This page is about Leedstown, Virginia and the Leedstown Resolves which was the forerunner to the Declaration of Independence.

This is where by 1678, Edward Bray had built a brick church, an ordinary, ferry, and wharf at the present Leedstown. Up to this date the site was known as Rappahannock.

After 1678, it was known as Bray's Wharf or Bray's Church.* By 1742, it was known as Leeds. Later it was known as Leedstown.

Leedstown is located on the Rappahannock River in Westmoreland County, Virginia. From this now sleepy community on the Rappahannock River began the spark of independence from England and a revolution not seen since against taxation. The revolt was against the Stamp Act formulated by Sovereign George the Third, King of Great Britain.

In 1608, when Captain John Smith and his party first explored the Rappahannock River Leedstown was a thriving Indian village, the home of King Passassack, of the Rappahannock tribe. Captain Smiths' party was attacked by these Rappahannocks, and Richard Featherstone was killed. He was buried on the southside of the Rappahannock river near the waters edge, a few miles below Leedstown.

Leedstown was created a town by an act of the Burgesses in 1742. Though little evidence remains now, Leedstown was a thriving port in colonial days.

Leedstown's claim to fame comes, however, from the Leedstown Resolutions. The historic event is immortalized with a tablet on the walls of the Courthouse at Montross, the county seat of Westmoreland County. It has been said by a Northern Neck historian, that "here in the clerks office are recorded writings of ancestors of more statesmen that we can find in all county clerk's offices of any state outside of Virginia. On the walls of the courtroom hang portraits of more men of national fame--native sons of the county--than we can find at any other county seat in America."

In 1765, the British Parliament, to raise revenues for the King, passed the Stamp Act. This act laid a stamp duty on all papers used for legal documents, liquor licenses, academic degrees, newspapers, pamphlets and almanacs, and it met with immediate opposition in the Colonies because it was direct taxation without representation in Parliament.
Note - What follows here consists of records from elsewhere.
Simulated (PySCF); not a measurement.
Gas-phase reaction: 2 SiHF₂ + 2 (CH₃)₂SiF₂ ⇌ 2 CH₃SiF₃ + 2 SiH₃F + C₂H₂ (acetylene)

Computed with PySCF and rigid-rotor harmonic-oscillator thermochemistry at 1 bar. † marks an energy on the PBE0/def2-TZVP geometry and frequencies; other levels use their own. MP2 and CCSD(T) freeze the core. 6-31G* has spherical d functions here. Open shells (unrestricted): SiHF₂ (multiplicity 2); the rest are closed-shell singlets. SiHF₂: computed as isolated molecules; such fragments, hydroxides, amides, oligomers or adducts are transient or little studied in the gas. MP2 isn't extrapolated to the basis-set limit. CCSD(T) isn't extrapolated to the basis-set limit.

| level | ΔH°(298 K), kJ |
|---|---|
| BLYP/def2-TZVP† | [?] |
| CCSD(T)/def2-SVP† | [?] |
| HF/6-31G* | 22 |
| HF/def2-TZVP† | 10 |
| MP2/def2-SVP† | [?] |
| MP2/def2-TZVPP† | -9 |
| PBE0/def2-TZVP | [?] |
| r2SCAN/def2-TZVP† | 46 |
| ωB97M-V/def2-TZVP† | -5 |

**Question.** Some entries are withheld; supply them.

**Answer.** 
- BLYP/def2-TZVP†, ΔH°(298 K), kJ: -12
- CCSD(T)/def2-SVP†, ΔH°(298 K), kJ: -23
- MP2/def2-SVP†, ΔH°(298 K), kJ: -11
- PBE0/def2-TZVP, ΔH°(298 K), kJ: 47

Archibald Ritchie, a Tappahannock merchant, announced he had stamped paper he'd use to clear his own ship with a cargo of grain to be shipped to the West Indies. There was quick response from the gentlemen of the surrounding counties. Thomas Ludwell Lee invited the planters to meet at Leedstown to make plans to stop Ritchie. One hundred and fifteen patriots responded to Lee's call and signed the resolutions, drafted by Richard Henry Lee, on February 27, 1766. The Church or tavern, depending on which story you believe, in which they met stood until ca. 1932. The Leedstown Resolves was the first of its kind to declare independence from England. This document antedated a similar paper signed at Mecklenburg, N.C., by more than nine years, and the national Declaration of Independence by more than ten years. The original manuscript, believed to be in Richard Henry Lee's handwriting, is preserved by the Virginia Historical Society.

General George Washington often visited Leedstown. He and his bride dined here in May, 1759. Their occasion was on their return to Williamsburg, following Marthas first sojourn at Mount Vernon. Washington spent the night of June 2, 1763, at Leedstown, and dined here July 13, 1771.

From a point below Leedstown a ferry operated to Laytons, on the south side of the river in Essex County, in Colonial days--it operated until about 1927 when the Downings Bridge to Tappahannock opened.

Following the Revolutionary War shipping at Leedstown began to decline as many planters moved west into the Kentucky and Ohio territories. In less than one hundred years since its beginning the colonial port had disappeared.

Late in the 19th century, Leedstown had a slight revival steaming from visits of the Rappahannock River Steamboat Line.

Today there is little left of the town save a few houses.

From Orville's World 2005

*  Leedstown in Westmoreland County, on the Rappahannock River was founded in the same year with Philadelphia, Pa., (1681) and in its beginning was far more prosperous. Its warehouses were better filled and its intercourse with England was greater and more profitable than that of Philadelphia. It is now a wharf on the Rappahannock River. It is not populated sufficiently to make it even a voting precinct.